The Rwandan capital of Kigali was the stage for the signing of the African Continental Trade Agreement (CFTA) by 44 of the continent’s 55 nations. With the aim of creating a single market for goods and services on the African continent covering 1.2 billion people, it would be the largest trade agreement reached since the World Trade Organisation was created in 1995.
However two of the nations not to sign up to the agreement in Kigali were Nigeria and South Africa, two of the largest economies on the continent. Nigeria cited fear of the deal undermining its local businesses and said it needed to hold talks with its trade union and business groups. Yet both nations are likely to sign up in the near future as such agreements will always require concessions to local interests before they are approved by national governments. This was seen when Wallonia initially held up the Canadian trade deal with the EU until a compromise was reached.

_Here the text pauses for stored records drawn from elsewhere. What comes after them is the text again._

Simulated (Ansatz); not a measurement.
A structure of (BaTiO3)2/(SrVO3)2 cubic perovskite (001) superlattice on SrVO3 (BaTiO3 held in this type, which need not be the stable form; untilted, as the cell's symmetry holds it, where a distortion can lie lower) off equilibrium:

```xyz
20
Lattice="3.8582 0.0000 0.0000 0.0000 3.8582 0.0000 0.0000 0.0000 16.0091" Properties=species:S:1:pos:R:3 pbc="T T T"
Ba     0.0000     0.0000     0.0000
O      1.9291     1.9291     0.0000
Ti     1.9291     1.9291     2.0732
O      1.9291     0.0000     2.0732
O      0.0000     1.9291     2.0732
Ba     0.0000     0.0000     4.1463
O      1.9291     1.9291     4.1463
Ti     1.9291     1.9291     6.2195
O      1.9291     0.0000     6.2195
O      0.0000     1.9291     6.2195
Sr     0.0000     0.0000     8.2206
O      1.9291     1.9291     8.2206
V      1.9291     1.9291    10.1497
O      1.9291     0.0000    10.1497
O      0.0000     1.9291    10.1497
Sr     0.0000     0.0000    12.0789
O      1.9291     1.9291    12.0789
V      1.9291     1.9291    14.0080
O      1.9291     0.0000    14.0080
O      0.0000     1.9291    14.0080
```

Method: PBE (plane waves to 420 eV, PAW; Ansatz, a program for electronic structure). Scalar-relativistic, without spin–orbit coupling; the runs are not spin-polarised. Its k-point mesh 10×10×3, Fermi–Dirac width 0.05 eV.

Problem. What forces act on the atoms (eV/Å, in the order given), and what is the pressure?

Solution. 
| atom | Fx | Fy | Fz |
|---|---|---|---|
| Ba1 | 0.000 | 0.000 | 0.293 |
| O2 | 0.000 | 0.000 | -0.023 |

While there would be short term losses on smaller tariff revenues, analysts predict the long term benefits of CFTA will outstrip these losses. By reducing tariffs and barriers to trade intra-African trade could be given a considerable boost. Trade between the African nations is believed to be as low as 15% to 18%, whereas Asia and Europe have an intra-continental trade rate of 60%. Analysts further predict the deal could boost the continent's economic output by 2050 to $29 trillion.
Although there are legitimate concerns over increasing Africa’s vulnerability to dumping of finished goods the deal could improve the continent's leverage since nations will be acting together and not as individuals. Although not a customs union now, 27 nations also signed a commitment for free movement.